I’ve spent the past week playing and reviewing Hogwarts Legacy, an exercise in wizarding wish-fulfilment that would once have been a no-brainer purchase for anyone who grew up fantasising about walking the hallowed halls of that imaginary castle.
But like the rest of the Wizarding World, including the ailing Fantastic Beasts franchise, Hogwarts Legacy has become caught up in the controversy surrounding JK Rowling’s statements about sex and gender. (This is a pretty comprehensive breakdown of what she has publicly said.) As someone who unequivocally supports trans rights, Rowling’s comments have soured and complicated my relationship with Harry Potter – and I am far from alone.
Discussions of the ethics of buying the game have generated thousands of tweets, many loudly calling for a boycott, others wrestling with financially supporting it. (Rowling played no part in its creation; developer Avalanche consulted closely with her team.) The discourse made it on to BBC Radio 4 last week, and has been covered by the Times, the Mail and Sky – another beat in the endless media culture war that trans people have been subjected to. If you’re wondering why Rowling’s comments on this issue have attracted so much attention, consider the climate they’re feeding into. For more on that, especially as it intersects with Hogwarts Legacy, read this breakdown by media critic Jessie Earl, who writes about transgender topics.
As a result of this controversy, some games media outlets decided not to cover Hogwarts Legacy. The moderators of ResetEra, one of the biggest and longest-established games discussion forums, have banned all mention of it. One of the game’s actors, meanwhile – Sebastian Croft, who also plays a character in beloved LGBTQ+ Netflix teen drama, Heartstopper – has followed the example of the stars of the Potter movies and issued a statement distancing himself from Rowling’s comments. “I was cast in this project over three years ago, back when all Harry Potter was to me, was the magical world I grew up with. This was long before I was aware of JK Rowling’s views,” he said, in a series of tweets. “I’m really sorry to anyone hurt by this announcement. There is no LGB without the T.”
Many people out there are likely unaware of what Rowling says on Twitter, and what Twitter says about her. And for some people, her views will have no bearing on whether they buy the game. But for the OG millennial contingent of Harry Potter’s fandom, this is not a fringe issue. The UK charity Stonewall reported last year that 18% of millennials identify as LGBTQ+. A majority of this generation agrees that, in the words of Croft, Emma Watson and other actors associated with the Harry Potter franchise, trans women are women and trans men are men; one-third of millennials have someone transgender in their lives.
When I asked people on social media for their views on the game, all but one mentioned Rowling’s association with it. “As someone with trans family and friends, this is an issue that I care deeply about, and I could never look them in the eye and say that I supported [Rowling] monetarily,” says Pat, a 31-year-old who found Potter’s veiled magical world captivating as a child. “I would implore anyone who claims to support trans people to stay away from this game.”

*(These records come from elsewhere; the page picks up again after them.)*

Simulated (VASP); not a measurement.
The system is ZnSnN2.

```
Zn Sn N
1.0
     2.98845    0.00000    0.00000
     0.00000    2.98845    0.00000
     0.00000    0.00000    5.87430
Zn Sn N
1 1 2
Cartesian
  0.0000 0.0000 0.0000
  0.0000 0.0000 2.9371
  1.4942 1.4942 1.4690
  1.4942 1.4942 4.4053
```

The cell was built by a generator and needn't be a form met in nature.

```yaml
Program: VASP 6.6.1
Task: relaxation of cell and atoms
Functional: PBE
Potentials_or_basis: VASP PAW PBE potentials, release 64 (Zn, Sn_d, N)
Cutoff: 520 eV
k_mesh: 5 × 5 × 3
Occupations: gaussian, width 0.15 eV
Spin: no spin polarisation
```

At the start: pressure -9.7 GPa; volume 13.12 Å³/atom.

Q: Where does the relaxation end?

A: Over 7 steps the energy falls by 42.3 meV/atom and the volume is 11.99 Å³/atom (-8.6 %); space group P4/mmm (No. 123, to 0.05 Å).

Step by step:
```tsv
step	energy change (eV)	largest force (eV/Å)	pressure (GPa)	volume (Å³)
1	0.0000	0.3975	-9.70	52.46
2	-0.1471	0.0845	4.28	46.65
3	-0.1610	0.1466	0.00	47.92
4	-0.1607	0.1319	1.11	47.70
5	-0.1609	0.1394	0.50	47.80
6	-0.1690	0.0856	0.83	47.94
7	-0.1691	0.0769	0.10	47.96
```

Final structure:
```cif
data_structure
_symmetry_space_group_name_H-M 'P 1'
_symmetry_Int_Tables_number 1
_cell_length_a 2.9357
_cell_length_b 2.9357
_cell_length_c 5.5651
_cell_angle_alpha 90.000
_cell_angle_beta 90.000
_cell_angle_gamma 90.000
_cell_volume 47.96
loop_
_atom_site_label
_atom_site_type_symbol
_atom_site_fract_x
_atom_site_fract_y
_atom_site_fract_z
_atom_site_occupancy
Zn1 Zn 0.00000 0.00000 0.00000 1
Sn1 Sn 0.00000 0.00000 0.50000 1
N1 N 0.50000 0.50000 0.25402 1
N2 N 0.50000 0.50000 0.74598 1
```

Tom, who is 29, told me: “I grew up with Harry Potter – it was a large part of my life right into my young adulthood. [But] I made a conscious decision to part ways … From what has been shown so far, the game itself seems almost exactly how I’d have pictured the perfect Potter game [would be]. I won’t be purchasing or playing it, however, as I know that Rowling will receive royalties from it, and I don’t want a single penny of my money to go into her pockets.”
Other Potter fans told me their misgivings won’t stand in the way of enjoying the game – which, as some pointed out, has been made by hundreds of people who have no association with Rowling. “I have been looking forward to it,” says Sarah, 31, who identifies as gender-fluid. “From my perspective, JK is a smart and successful woman who, despite her differing opinions from mine, has a right to use her platform in any way she wants … Even if I did want to save my money and boycott this game, I think condemning others is a bad look. You can support trans people, donate to them, march with them, and still not want to overanalyse a video game.”
Henry, who is 38, says that “while I am concerned and don’t agree at all with JK Rowling’s comments regarding transgender people, I’m still keen to give Hogwarts Legacy a go, largely because the content itself is seemingly not transphobic.” (Rowling has denied accusations of being transphobic.) “I feel if I’m only able to enjoy art/entertainment from a person or groups of people that have never done anything horrible in their lives,” Henry adds, “I won’t be able to enjoy anything at all.”
It’s said that there’s no ethical consumption under capitalism, but as 31-year-old Fi puts it, we have a choice about where we spend our money. “I’m a peak Harry Potter millennial: queued to buy the books, obsessed over the movies, bought merch and film memorabilia, went to the studio tour multiple times. I used to get excited about the thought of reading the books to my future kids,” she says. “But that was before. I now have no intention of buying the game … And for anyone who argues that we still buy phones that were probably made unethically and drive cars using petrol, we need to do those things to survive and partake in society. We can survive without buying Hogwarts Legacy.”
Social media has made it difficult to remain blissfully ignorant of the views and values of writers, artists and game developers, and how they might conflict with our own. For my generation, who have been living online since adolescence, what we play, watch or read – especially what we pay to play, watch or read – has become something that others might judge us by. Hogwarts Legacy may not be Rowling’s game, but it is emblematic of how spending money on entertainment often makes us part, willingly or not, of a bigger conversation – and how our relationships with the culture that helped shape us as kids can cause us consternation as adults.